Walker admits that the expected £1.4bn price tag was “a bit more than I wanted to pay”, 18 months after he first offered £1bn for Iceland. But he claims “it is a good deal for everybody involved as Landsbanki have given us a vendor loan at a very good rate”.

The equity value of the deal is £1.55bn, but the enterprise value is £1.4bn because there is £150m of cash on the retailer’s balance sheet. Walker has acquired the backing of a trio of partners to help him fund the bid.

It is understood Landmark Group, the Middle Eastern retailer controlled by Micky Jagtiani, will provide a significant proportion of the backing. DFS founder and Walker’s personal friend Lord Kirkham and South African private equity firm Brait will also provide funds.

Morrisons and Asda had also expressed an interest in buying Iceland, but the size of its estate is believed to have caused concerns over competition rules and strict restrictions on some sites’ use as frozen food premises. Bain Capital and BC Partners, the private equity firms which bid for the retailer, were likely to have been attracted by Iceland’s strong cash flow.

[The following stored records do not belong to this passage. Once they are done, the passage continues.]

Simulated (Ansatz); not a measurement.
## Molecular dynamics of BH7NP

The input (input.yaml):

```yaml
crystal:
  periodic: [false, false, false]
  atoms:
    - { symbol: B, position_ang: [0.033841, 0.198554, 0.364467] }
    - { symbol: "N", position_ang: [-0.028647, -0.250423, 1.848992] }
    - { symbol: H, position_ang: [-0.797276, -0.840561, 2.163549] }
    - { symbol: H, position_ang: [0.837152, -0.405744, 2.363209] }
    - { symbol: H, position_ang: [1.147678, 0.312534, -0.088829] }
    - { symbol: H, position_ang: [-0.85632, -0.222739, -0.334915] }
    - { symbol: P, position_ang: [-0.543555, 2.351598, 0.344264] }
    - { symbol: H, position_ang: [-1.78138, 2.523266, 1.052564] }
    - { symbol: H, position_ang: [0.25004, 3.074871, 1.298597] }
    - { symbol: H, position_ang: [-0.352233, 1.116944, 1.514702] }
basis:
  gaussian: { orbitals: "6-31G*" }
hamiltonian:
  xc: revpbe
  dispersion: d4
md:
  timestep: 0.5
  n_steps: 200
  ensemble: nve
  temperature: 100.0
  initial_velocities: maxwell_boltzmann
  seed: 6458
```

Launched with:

Performance has been strong in the six years since Walker returned to run Iceland. Like-for-like sales have increased by more than 50% and profitability has been restored. Net profit in the financial year to March 2011 climbed by 14.8% to £155.5m and EBITDA reached a record £187.9m.

Last week, Nielsen data revealed the retailer delivered a 7.5% increase in sales by value in the 12 weeks to February 4, when its strong party food range is likely to have proved key in winning festive spend. The retailer is attracting around 5 million customers a week. So what are the reasons for its success?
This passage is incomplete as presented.